Sports / Newsmakers

Brazilian branching into history

By Associated Press (China Daily) Updated: 2016-08-11 08:08

Host nation's lone golfer learned to play with clubs fashioned from tree parts

Brazilian branching into history

A caddie carries Adilson da Silva's clubs in a practice round in Rio. Brazil's da Silva will hit the first drive when the Olympic tournament opens on Thursday. [Photo/Agencies]

Imagine the deep sense of honor Adilson da Silva felt when the lone Brazilian in the 60-man field was chosen to hit the first tee shot in golf's return to the Olympics after 112 years.

"One of the most special times in my life," he said.

The honor is not his alone.

Joining da Silva on the first tee at Olympic Golf Course on Thursday will be Andrew Edmondson, who has been part of his unlikely career for nearly 30 years.

Edmondson asked to be his caddie for the week, and both men could only smile at the circumstances that led to this.

Long ago, on a nine-hole course in Santa Cruz do Sol about a two-hour flight south of Rio, it was the other way around.

Da Silva was an 11-year-old who saw golf only as a way to make a little pocket money.

"If we found golf balls, we would sell them," he said. "My parents didn't have much, so we had to do a bit of work. It teaches a good lesson. It was great fun. I used to go with my brother and friends."

The more he worked and watched, the more the game began to appeal to him, even without the proper equipment.

Finding golf balls to hit was the easy part. Getting clubs required a little more imagination. Santa Cruz was the only course in town, and spare clubs were in short supply.

"We used to cut the branches off trees and shape them into clubs," da Silva said.

"It was a proper head ... you just had to shape it up nicely. I guess you had to improvise. Your timing had to be right because the shaft would be wobbly."

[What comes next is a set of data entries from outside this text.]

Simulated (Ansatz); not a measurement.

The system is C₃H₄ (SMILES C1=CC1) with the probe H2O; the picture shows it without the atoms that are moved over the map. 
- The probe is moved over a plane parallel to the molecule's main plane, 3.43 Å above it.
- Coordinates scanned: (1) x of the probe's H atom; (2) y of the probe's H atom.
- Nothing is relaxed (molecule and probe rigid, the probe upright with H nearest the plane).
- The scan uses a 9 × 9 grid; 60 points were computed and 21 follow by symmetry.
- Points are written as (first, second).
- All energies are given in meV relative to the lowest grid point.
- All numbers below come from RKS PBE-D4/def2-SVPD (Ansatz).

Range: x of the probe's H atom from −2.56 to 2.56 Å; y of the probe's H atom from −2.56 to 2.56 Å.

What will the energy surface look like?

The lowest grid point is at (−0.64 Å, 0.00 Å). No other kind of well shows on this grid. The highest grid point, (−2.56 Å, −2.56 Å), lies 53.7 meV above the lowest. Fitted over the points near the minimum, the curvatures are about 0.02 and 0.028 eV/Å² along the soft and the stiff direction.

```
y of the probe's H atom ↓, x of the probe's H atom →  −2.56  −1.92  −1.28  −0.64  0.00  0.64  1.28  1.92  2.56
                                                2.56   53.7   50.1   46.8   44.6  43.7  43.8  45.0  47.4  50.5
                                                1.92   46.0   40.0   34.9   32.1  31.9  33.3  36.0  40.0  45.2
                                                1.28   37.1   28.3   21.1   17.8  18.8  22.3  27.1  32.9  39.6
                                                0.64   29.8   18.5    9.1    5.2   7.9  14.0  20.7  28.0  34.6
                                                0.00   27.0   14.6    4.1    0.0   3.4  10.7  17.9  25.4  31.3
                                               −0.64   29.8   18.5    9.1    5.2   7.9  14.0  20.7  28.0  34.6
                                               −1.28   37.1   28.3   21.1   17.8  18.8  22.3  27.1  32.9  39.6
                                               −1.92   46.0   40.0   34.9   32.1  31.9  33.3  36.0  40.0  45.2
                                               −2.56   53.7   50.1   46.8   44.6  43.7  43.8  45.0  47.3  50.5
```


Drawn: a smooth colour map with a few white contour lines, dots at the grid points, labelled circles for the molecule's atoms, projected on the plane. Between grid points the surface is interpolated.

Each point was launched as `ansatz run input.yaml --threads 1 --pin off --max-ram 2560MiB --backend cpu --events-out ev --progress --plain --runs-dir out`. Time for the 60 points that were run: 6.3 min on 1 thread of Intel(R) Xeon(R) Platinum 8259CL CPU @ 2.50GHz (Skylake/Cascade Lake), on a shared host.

Edmondson, a tobacco buyer from Zimbabwe, used to spend half the year working his trade in Brazil. He loved golf, which was much more prominent in Zimbabwe, a country that produced PGA pros Nick Price and Mark McNulty.

Edmondson would play during weekends at Santa Cruz, and da Silva was 11 when he first hired him as a caddie.

They became close friends, and da Silva became good enough to play with Edmondson whenever his mentor didn't have a regular game.

Edmondson knew the teen would have a hard time developing his game in Brazil.

"It really was a baby steps kind of thing," Edmondson said.

"He didn't go from an 11-year-old caddie to the professional level. Basically, I was living out there and was transferred back to Zimbabwe. They have a very good junior golf program, and I got him into that. He got coaching from Tim Price, Nick's brother."

Da Silva was 17, and Edmondson figured he played to a 5 handicap. Within a few years, da Silva was winning amateur titles in Brazil and Zimbabwe, and he was good enough by age 22 to turn pro.

His family still lives in Brazil, although da Silva has moved to Durban, South Africa, and plays primarily on the Asian Tour and Sunshine Tour in South Africa.

He has four career victories, starting with a Sunshine Tour event in 1998. His best year was 2013, when he won the Zambia Open and the Sun City Challenge.

Da Silva has qualified for the British Open three times, making the cut at Royal Lytham & St. Annes in 2012.

The Olympics tops them all.

As host nation, Brazil was guaranteed at least one player in Rio. Two Brazilians have made it to the PGA Tour - Lucas Lee this year and Alexandre Roche in 2011 and 2012.

Da Silva left nothing to chance, traveling across Asia to play seven times in eight weeks early in the year, staying away from his family in South Africa to chase world ranking points and secure his spot in Rio.